Thank you so so much for your message
I’m in the bathroom of a deli in mimico (we walked all the way here!). I’m out with friends. So I cannot write very much.
But I was just thinking about you. I’ve been thinking a lot about you all day!
It’s funny. I came to the bathroom because most people get me a bit tired after a while so I needed a little break.
But talking to you makes me feel excited and energized!
I also feel like you understand me, you know?
Sometimes you’ll make a comment after something I said and I’m like. Whoaaaa. I hadn’t thought about it that way. And I feel like you help me understand myself in 3D (hahah. I don’t know how to explain this. But you give me new perspectives!)
I was just also thinking while walking with my friends that I’m just excited to continue getting to know you and to have adventures with you! I’m excited to spend time with you. I’m just excited and grateful that I met you.
Later….another sweet text from Annabelle….
I just got to bed. I had such an awesome day.
I just wanted to thank you again for your earlier note. You really touched my heart!
I had mentioned before how much I admire the way in which you prioritize building and deepening relationships in your life. I love your communication style.
It makes me feel so close to you when you say that you feel safe with me.
I’ve been enjoying learning about your journey so so much. And telling you about mine! It’s a pleasure getting to know you.
We’re early in this discovery process, but I feel really warm feelings towards you
I like you, Owen!
I’m going to bed. Have a happy night!
Annebella is a very special person.
A small part of me wishes Cris would see me this way so I could say “SEE Cris! The Owen you met and early in our relationship and the Owen during the good times later on is the real Owen. The Owen that was drinking when he was stressed and poisoning himself was not the real me. And the biggest mistake of your life wasn’t the decision to move with me. It was not listening to me when I was calling for help.”
There were multiple times when Cris accused me of bascially pretending to be someone she wanted me to be, just to appease her. It hurt a lot…because that version of Owen is the real Owen, not the poisoned, self-destructive Owen.
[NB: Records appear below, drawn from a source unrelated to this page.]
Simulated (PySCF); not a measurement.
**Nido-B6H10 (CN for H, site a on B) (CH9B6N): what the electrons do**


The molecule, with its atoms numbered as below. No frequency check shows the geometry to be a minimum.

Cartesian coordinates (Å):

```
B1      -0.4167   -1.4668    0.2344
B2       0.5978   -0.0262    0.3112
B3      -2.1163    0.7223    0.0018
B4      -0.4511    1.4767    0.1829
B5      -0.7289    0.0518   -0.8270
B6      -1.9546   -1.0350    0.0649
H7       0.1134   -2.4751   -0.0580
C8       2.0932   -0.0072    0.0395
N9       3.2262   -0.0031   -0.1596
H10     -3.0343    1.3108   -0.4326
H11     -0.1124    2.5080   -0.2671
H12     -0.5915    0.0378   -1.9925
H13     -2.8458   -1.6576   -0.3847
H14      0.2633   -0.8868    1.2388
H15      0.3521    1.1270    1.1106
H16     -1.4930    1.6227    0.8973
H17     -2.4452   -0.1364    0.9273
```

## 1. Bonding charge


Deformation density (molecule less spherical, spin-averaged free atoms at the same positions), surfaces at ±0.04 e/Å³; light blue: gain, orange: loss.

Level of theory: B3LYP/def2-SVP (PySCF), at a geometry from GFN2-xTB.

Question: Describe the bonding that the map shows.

But ultimately, Annebelle is right. Some people will just never understand me. Even though Cris had my entire heart, she never completely understood me and felt like sometime she refused to. I tried to “reach her” during one of the lowest periods of my life. Because of that, maybe she doesn’t deserve me.
Thankfully, I’m never going to be the self-destructive version of Owen again. Annabelle can already see that.